Lucky Us
by Amy Bloom
Random House
I judged a book by its cover. I did. When I saw the tightrope-walking zebra and lion, the stage and red-I’m-assuming-velvet curtains on the cover of Lucky Us, I had visions of Water for Elephants, for some reason. The blurb sure didn’t give me that impression, though–two sisters, a “hopeful star” and a “sidekick”, a cross-country trek, promises of fame … that was my kind of story and it sat in my queue, waiting. About the time I was ready to start my next book, I caught a bit of The Diane Rehm Show (link) featuring author Amy Bloom–totally missing the title of her novel–and liked what I heard about two sisters, their escape to Hollywood, love lost and found. Imagine my surprise when I opened Lucky Us the next day on my Kindle–same book!
Iris and Eva are separated by several years and two moms–it is their flimflam father who joins them, but still a pretty pitiful excuse for family. Dad isn’t really the English professor he’s fashioned himself to be in a small Ohio college town–he’s just a Shakespeare quoting hustler who has his cover blown when Iris’s mother dies. Desperate for fame and fortune, Iris enters elocution contest after contest, stashing her prize money so she can make a getaway–the sooner the better. Dad steals the money, but the girls still make it out on a Greyhound and are California bound.

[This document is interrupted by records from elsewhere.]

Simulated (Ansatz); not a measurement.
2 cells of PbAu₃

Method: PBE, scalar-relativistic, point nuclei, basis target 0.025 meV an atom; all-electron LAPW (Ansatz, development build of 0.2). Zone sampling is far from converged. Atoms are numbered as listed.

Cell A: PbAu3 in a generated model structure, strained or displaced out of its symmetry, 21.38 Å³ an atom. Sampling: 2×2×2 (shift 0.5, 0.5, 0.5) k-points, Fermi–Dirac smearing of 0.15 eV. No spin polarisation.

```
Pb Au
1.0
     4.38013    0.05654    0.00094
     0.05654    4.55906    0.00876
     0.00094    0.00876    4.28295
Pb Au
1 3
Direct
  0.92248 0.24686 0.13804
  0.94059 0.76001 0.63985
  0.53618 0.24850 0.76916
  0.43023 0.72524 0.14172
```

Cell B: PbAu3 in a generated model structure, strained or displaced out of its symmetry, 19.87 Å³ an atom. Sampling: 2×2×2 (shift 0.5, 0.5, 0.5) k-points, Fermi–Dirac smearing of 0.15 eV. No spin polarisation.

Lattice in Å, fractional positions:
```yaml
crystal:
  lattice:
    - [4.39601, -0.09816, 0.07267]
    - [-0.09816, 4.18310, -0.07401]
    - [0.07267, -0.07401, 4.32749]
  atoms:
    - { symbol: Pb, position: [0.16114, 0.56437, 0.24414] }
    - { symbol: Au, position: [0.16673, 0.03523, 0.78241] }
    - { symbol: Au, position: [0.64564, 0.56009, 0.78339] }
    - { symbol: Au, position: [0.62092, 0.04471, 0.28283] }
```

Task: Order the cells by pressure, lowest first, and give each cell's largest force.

From first Hollywood and then New Jersey, Bloom surrounds the girls with characters who could be straight out of John Irving novel–the Mexican makeup artist Francisco and his beautician sisters; the Torelli’s, a nouveau riche family of Catholic Italians; Rose Sawyer, the cut-throat lesbian actress; Gus, an innocent German-American imprisoned as a traitor; Danny, the stolen orphan; Clara, the Black jazz club singer. But this cast of characters didn’t just move the plot along. Eva and Iris piece together a rag-tag family of sorts to replace the one they’d never had.
I liked that. Eva’s family wasn’t modeled on Leave it to Beaver. It was messy and patched together–but it sustained them.
And isn’t that what family is meant to do?